If you are going to drive a 60Ω relay, then why did you leave the 10Ω resistor in place? You have effectively reduced the current that the transistor is switching from E/R = 5/10 = 500mA to 5/(10+60) = 71mA. What does that do the base current requirement and R3?...I would like to ask can I control a relay using this circuit? The relay has 60 ohm resistance...
With the 10Ω left in place, you are wasting 10/60 of the voltage that would otherwise appear across the relay coil?
When you switch a relay, the inductance of the relay coil becomes important because you have a RL time constant when switching the relay on. You also store energy in the inductance that does bad things to the transistor as you switch the relay coil off. You must add a "snubber" (sometimes called "catch") diode around the relay coil to prevent killing the switching transistor with the huge inductively induced voltage spike that would otherwise happen as the transistor turns off.
Here is a case when a time-domain transient .tran simulation is appropriate. I have modeled the dynamic behavior of the relay coil as an inductor which has your specified 60Ω resistance but I added ~90mH of inductance. If you know, or have a way of measuring the actual coil inductance, then use your number. 90mH is a guess that comes from experience.
I have modified the simulation such that the independent variable is time. I changed V2 into a pulse generator that emulates a port-pin. Also based on my experience, I selected a pulse duration to switch the relay which is about as fast as a small relay can be expected to switch on/off. Large relays could not follow a pulse this short...
I selected a fixed value of R3 that I guessed would provide sufficient base current to Q1 because now its maximum Ic is E/R = 5/60 = 83mA. Lets see how I did?
First, look at the timing of V2 (red trace). It turns on at 1ms and off at 14ms.

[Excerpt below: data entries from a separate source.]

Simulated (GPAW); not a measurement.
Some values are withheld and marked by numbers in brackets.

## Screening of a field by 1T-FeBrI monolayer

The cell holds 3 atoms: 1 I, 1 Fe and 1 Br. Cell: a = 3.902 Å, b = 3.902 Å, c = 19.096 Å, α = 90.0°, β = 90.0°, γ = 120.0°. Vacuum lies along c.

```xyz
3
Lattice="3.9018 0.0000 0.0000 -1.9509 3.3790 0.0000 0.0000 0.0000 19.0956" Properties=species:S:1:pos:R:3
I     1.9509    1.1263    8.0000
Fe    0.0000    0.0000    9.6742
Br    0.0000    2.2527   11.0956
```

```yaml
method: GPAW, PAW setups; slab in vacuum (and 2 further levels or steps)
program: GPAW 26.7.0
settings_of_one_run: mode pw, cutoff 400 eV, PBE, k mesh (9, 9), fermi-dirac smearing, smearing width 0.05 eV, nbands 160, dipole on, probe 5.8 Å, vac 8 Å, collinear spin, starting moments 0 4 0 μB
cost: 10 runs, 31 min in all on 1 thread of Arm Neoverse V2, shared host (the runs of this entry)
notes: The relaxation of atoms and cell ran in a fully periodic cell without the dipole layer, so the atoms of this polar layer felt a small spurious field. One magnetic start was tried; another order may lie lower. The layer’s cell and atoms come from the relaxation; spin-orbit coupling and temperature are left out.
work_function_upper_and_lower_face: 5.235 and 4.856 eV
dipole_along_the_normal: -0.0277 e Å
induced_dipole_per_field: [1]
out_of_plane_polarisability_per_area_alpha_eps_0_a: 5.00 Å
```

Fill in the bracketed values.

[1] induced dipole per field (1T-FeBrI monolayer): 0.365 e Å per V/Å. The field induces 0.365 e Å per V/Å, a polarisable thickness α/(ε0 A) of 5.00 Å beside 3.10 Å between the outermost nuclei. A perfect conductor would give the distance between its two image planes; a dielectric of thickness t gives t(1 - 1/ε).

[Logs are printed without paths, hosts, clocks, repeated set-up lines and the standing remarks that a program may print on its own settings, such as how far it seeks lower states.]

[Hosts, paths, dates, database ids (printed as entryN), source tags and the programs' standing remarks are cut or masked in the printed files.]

Note the current through the relay coil (yellow trace). It shows a RL time-constant both turning on and turning off. The peak current reached is ~83mA, just as predicted. Note the voltage at the collector V(c) blue trace. When the transistor is on, it settles to a "saturated" voltage of about 0.1V, meaning there is 5-0.1 = 4.9V across the relay coil. Now look at what happens when the transistor turns off at 14ms. I will let you explain what is causing V(c) to jump ~0.7V above the 5V supply voltage, dwell there for ~7ms before finally settling back to 5.0V.
Finally, look at I(R3) green trace. With R3=470Ω, the current sourced by the port pin is ~5mA. Q1 is asked to switch 83mA with a base current of ~5mA. Do you think that is enough? How do you tell?